Indian Pioneer Papers - Index
Indian Pioneer History Project for Oklahoma
Date: Sep 16, 1937
Name: Mrs. Mattie Baker
Post Office: Pauls Valley, Oklahoma
Residence Address:
Date of Birth: March 17, 1872
Place of Birth: Arkansas
Father: W. L. Ready
Place of Birth: Tennessee
Information on father:
Mother: Margaret Smithon
Place of birth: Tennessee
Information on mother:
Field Worker: Maurice R. Anderson
I, Mrs. Mattie Baker was born in
1872 in Arkansas. I came to the Indian Territory with my father and
mother in 1888. We came from Arkansas in a covered wagon. We
first settled at Pauls Valley and my father rented some land on the east side
of the railroad track at Pauls Valley. The first year we were
here, my father had the land where the east side of Pauls Valley is now sown
in wheat. There was a cotton gin east and it was run by water.
There was a grist mill there and according to older settlers as well as myself
this mill was put there by Zack Gardner in the early seventies.
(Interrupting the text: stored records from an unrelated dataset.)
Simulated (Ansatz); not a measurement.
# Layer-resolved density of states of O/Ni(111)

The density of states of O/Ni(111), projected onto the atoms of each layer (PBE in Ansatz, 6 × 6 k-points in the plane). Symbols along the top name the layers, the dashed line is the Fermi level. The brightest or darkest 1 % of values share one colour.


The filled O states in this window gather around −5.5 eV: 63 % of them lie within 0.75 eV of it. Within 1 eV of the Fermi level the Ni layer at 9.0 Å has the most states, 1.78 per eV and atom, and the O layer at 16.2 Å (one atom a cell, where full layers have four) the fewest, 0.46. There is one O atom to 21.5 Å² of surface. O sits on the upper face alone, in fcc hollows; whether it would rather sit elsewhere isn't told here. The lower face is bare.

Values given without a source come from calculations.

My father farmed at Pauls Valley
two years and then we moved southwest of Pauls Valley about ten miles, where
my father had bought a lease.
There wasn't any school in that
part of the country, so with help from some neighbors, my father built the
first school in that part of the country. It was a log school house
built of split logs and with wooden pegs driven into other logs for seats. I
went to this school and we only had Blue Back Spellers for books. The
school only held six months out of the year and it cost one dollar and fifty
cents a month for each child sent. This school was named for my father
and was called Roady School.
When we came to Pauls Valley we
had to ford the Washita River at Zack Gardner's mill. There was a ferry
crossing at Cherokee town at the time we came to Pauls Valley.
I married R. P. Baker after we had
been at Pauls Valley a few years and he told me that he and his brother came
to Pauls Valley in 1872. They were orphan boys and he was only sixteen, and
the younger of the two. He said when they came here this was a
wild country and that there was a stage line running from Caddo to Fort Sill
through Pauls Valley and that it was dangerous for a white man to start west
from Pauls Valley by himself as the Comanche Indians were bad. He and
his brother helped put up hay along this stage line, between Pauls Valley and
Fort Sill, and after the railroad came through this stage line was stopped.
My husband put in the first
livery stable at Pauls Valley. My husband was also in the grocery
business at Brady. At that time there were two stores, a blacksmith shop
and a gin at Brady. There were lots of people trading at this little
place. After automobiles came in they killed those little towns as
people went to trading at the larger places where they could buy their
groceries cheaper.
I now live at my home on the
southwest side of Pauls Valley.
Submitted to OKGenWeb by Brenda Choate <bcchoate@yahoo.com>
August 2000.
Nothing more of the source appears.